I am fascinated by Lukes work because he has used different thickness layers of the paint to form texture and materialisation. I find the pieces appealing and aesthetically pleasing because they show some emotion and are as though they contain a story or history. Roberts uses tone to produce a mixed mood and highlight that internal emotion associated with every person. Our emotions and life experience are what make us unique and shape our personality and character. Roberts is uses this to convey his own understanding and interpretation of this theory. I found this fascinating because as well as giving his response, Luke has allowed space for the audience to interpret the work in their own way. I believe this is a key factor in Fine Art because is challenges a concept or theory in a more expressive creative way.

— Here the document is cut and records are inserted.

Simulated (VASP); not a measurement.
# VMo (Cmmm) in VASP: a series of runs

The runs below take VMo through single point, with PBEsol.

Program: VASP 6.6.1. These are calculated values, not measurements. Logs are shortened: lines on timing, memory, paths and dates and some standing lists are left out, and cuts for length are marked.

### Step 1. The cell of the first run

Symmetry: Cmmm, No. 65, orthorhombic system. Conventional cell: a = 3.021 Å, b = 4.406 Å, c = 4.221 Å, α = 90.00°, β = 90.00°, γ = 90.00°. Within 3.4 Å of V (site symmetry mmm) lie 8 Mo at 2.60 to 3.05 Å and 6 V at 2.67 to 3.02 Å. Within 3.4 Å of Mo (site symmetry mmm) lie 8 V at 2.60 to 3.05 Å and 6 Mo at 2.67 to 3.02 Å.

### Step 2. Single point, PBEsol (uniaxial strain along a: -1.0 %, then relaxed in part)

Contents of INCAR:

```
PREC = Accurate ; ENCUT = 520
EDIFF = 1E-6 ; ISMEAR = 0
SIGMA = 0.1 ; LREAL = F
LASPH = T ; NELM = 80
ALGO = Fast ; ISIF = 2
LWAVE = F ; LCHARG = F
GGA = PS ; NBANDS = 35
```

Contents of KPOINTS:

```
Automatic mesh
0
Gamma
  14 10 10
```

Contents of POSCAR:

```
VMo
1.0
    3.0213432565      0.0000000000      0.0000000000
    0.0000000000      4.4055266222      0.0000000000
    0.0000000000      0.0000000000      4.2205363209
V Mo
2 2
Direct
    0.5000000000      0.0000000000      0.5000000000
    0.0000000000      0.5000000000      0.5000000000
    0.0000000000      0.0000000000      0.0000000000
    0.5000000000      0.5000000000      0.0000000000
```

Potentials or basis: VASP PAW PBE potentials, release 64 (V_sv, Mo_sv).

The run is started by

The Women in Focus exhibition is a two-part exhibition. Currently, the first part is on display which focusing on ‘Women Behind the Lens’ which celebrates a range of female photographers throughout history and some pioneering female photographers in Wales. This exhibitions including the work of Clementine Schneidermann and Mary Dillwyn. The brief at the beginning of the exhibition gives the audience an outline of it to help them grasp an understanding of the work whilst exploring through the different works, themes and representations. The brief also stated that this exhibition is to celebrate the first stage of progression for equality – the right to vote for women in 1918. Over the last 100 years men and women have become more equal especially through the arts.
I was particularly interested in the work of Sian Davey’s who displays two pieces: Martha and Alice which were two series of photographs she produced. I mostly focused on the piece ‘Martha’, an artwork which involved 10 young women, the artists’ daughter and her friends posing with a range of attitudes and reactions to their exposure. I over heard from another visitor in the exhibition that Davey’s spent almost two years gaining the trust of her daughters friends for this photoshoot. I interpreted this photo a trust and confidence photo because you can see from the positioning of the girls and each of their expressions they all have different levels of security and willingness to be visible in it. When looking at this piece of art the question “What if it was a male photographer’s work?” comes to mind which would change the response of the audience and possibly make the work into an objectification piece. At first glance, the image looks as though the models are being exposed and documented behind the lens but, when you begin to look more closely at their expressions, you can start to see a softer, more insecure representation. This made me realise the work was not to objectify but to gain the trust of the models.
I feel I responded well to this exhibition because it conveys similar subjects as my theme of female equality and, made me question the common reaction it is getting as well as how it could be very different if the artist was male.
The Discomfort Zone exhibition was based in Three Doors Up, a space in the middle of Cardiff. A group of Level 5 students included objects and videos which made me really very uncomfortable and even cringe. As you entered the exhibition you were immediately hit by high pitch sounds and the disappointment that the so-called Buffett was in fact a piece of art – quite disturbing sandwiches and salads contained in jelly. The further you travelled into the exhibition the more uncomfortable it got because there were different features added for us to process. This made it difficult to focus on the work but develop a response from the audience which I think was an intension of theirs.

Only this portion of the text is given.